Is intelligence expandable and malleable, or is it physical and fixed?  There is a level where it doesn’t matter.  Telling students that intelligence is expandable and malleable does have an effect.  It results in higher test scores and better performance.  But on the other hand, is it good policy to lie to students, if we’re wrong about the malleability?

Maybe we’re talking about different definitions of “intelligence.”  Engle and Chabris may be talking about a core aspect of intelligence that is not malleable, and Dweck and Aronson may be talking about knowledge, skills, and even metacognitive skills that can be grown throughout life.  But we say that “intelligence” is malleable, and the work in stereotype threat tells us that the language matters.  What words we use, and how (and when) we prompt students impacts performance.  If we don’t say “intelligence can be grown like a muscle” and instead say, “knowledge and skills are expandable and malleable,” would we still get the same benefits?
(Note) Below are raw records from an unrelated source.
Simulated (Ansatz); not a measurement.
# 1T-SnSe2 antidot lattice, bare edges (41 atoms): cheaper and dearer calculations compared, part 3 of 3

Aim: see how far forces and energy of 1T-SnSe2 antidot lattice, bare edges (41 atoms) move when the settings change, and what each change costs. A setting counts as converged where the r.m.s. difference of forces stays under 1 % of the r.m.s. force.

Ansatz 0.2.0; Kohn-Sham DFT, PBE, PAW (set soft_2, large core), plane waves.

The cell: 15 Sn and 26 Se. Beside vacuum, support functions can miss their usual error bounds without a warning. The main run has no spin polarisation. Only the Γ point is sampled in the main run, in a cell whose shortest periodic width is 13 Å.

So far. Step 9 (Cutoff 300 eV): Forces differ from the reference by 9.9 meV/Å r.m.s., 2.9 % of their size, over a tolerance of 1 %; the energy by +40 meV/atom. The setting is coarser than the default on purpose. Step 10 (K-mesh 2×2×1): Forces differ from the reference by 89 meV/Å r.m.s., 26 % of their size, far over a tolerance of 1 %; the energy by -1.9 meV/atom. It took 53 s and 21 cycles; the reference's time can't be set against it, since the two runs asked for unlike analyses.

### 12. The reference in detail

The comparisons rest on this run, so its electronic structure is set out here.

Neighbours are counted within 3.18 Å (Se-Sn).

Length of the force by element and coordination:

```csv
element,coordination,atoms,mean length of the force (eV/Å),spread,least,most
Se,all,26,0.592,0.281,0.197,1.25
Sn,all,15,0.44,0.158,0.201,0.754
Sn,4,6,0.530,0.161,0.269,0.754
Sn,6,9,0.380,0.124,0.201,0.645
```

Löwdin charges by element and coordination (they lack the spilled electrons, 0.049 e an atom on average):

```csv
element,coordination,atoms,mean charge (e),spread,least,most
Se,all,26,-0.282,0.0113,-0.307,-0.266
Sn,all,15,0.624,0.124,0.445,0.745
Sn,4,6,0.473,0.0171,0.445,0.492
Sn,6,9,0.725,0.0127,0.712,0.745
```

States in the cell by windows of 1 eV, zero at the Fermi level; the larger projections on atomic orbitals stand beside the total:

I’m not a psychologist.  When I was an education graduate student, I was told to think about education as “psychology engineering.”  Educators take the science of psychology into actual practice to create learning systems and structures.  I look to the psychology to figure out how to help students learn. While Dweck and Aronson are explicitly giving educators strategies that really work, I worry about the conflict I see between them and other psychologists in terms of the basic science.  Is it a good strategy to get positive learning effects by telling students something that may not be true?